Visiting Hamble Club’s ground, the Hamble Community Facility, the one really striking thing is the newness of it all. Signs of recent construction are still everywhere from the nails and screws which litter the floor of the new stand to the heavy plant tracks in the mud. It was all very different the last time I came here, back in late 2012. The ground which, then named the Shell Mex Ground, was a fairly run of the mill – and slightly run down – Hampshire League ground. There are still a few leftovers from this time – the tea hut in the old portakabin, the dugouts, and an old section of pathway, but apart from these it is all gleaming and fresh – so much so that before I take my seat in the stand I instinctively check to see whether the paint on the back wall is wet.

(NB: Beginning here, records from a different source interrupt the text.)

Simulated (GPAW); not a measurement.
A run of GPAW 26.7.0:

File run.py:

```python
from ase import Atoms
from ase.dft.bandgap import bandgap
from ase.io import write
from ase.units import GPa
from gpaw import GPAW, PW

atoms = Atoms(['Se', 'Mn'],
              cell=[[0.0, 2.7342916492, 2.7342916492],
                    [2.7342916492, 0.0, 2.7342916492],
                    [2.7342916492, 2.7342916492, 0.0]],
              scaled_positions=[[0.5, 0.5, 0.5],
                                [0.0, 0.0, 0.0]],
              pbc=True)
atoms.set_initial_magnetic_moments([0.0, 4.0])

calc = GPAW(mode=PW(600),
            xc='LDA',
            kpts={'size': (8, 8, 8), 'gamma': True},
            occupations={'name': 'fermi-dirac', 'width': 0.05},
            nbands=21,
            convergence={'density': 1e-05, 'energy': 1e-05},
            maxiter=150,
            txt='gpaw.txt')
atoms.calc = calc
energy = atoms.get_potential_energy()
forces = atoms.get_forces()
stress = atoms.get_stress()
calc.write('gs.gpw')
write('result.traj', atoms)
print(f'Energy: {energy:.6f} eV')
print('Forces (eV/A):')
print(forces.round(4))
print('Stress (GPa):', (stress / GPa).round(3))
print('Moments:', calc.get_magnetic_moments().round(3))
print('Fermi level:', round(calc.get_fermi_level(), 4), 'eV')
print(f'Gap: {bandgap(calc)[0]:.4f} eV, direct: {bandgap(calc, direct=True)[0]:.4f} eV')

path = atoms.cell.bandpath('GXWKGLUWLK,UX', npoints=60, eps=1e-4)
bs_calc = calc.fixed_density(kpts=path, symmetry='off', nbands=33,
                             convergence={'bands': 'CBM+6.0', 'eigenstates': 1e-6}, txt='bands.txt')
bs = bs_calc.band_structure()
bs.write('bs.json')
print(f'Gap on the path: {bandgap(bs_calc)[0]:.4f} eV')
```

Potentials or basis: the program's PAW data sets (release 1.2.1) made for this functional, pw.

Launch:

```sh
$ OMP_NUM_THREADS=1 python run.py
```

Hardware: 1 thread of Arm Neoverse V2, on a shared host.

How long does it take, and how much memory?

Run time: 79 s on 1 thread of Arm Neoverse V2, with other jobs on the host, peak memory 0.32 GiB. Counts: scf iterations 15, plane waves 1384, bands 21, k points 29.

My last visit had been to see Hamble Club’s reserves play AFC Aldermaston’s reserves. Neither the smell of wet-paint, or success in evidence as the reserves were enduring a season which could best be described as a little difficult. In their first six games of the season they had shipped 73 goals for only three at the other end and were firmly rooted to the bottom of the Hampshire Premier Combination (whilst the first team were themselves at the foot of the Hampshire Premier League). I was the only spectator who was not either a club official, or relative of a player which left me a bit self-conscious – not helped when I got smacked in the face by the ball.
How times have changed – to begin with I notice that reserve fixtures now cost a couple of quid to get into. On field success in the Hampshire league has meant that Hamble were contenders for promotion to the Wessex League, but such a step-up necessitated substantial work to the ground in order meet the much higher Wessex League standards. Hamble though have risen to the challenge and the programme carries a statement from the league which congratulates the club, and fellow promoted side Baffins Milton Rovers on managing to upgrade their facilities in such a short time-frame. Having been involved in a project to upgrade a semi-derelict cleaner’s supply cupboard into a community room which has hit snag after snag for 18 months I can vouch that virtually creating a football ground from scratch in a tight time-frame is quite some achievement so it therefore seems a bit churlish to say that the stand at Hamble Club affords a pretty poor view thanks to the number of posts supporting the roof of the structure, but I suppose you can’t have it all.
The appearance of Hamble Club on the Wessex League stage and the development of the ground also raises something of an interesting question as to just who are the biggest team in the village? Next-door neighbours Folland Sports have the history, but as things stand Hamble Club sit atop the Wessex’s Division One, whilst Folland’s languish toward the bottom of the table.
I’ll leave that up to others to decide, but seeing them in action against bottom-club Pewsey Vale it is apparent that Hamble Club boast a strong side and the Monks (Hamble’s recently acquired nickname, which seems a little odd for a side whose roots lie in a social club) dominated the opening to such an extent that it was at least quarter of an hour before Pewsey Vale even look like mounting an attack which came by way of a long free-kick hoisted into the danger area which the Hamble defence cleared easily.
Pewsey’s biggest friend in the first half is the Linesman’s flag. Hamble were adjudged offside so many times that I lost count, but it seemed like getting on for double figures. Still, Hamble did manage one attacking foray which didn’t end in a raised flag and through this took a one goal lead into half-time.
Such a slender lead meant that though Pewsey, who were outplayed both in terms of skill and physical power, were down they were by no means out of the game. Their number three did a particularly good job of keeping his colleagues spirits up by offering plenty of encouragement and praise to ensure shoulders and heads didn’t drop toomuch and around 20 minutes into the second half Pewsey won a couple of corners in quick succession. These didn’t produce anything to test the Hamble ‘keeper, but served as a reminder that Hamble’s failure to put the game to bed early could have cost them dear had Pewsey got a stroke of luck.
With both sides still seeking something from the game the pace of the game really picked up in the final stretch. To aid their efforts Hamble brought on Nathan Lynch a big centre forward, playing in the number 12 shirt. As desired this succeeded in shaking up the Pewsey defence and Lynch had a hand (literally according to the Pewsey Vale players) in the second Hamble goal, putting Hamble’s number 7 Nick Watts clear through on goal.
Watts is a player whose name I clocked on the team board when I arrived as he has been with Sholing, one of the top Wessex League sides where he was part of the squad who won the FA Vase. Throughout the game his short passes and good movement were a key element in Hamble’s attacking play and I had him odds on to make the most of his chance. The margin of error was narrow, but Watts managed to just squeeze the ball past the onrushing Pewsey goalkeepers outstretched foot and just inside the right hand post. The Hamble players celebrated, knowing that at this late stage the game was beyond Pewsey. Final score 2-0 to Hamble Club.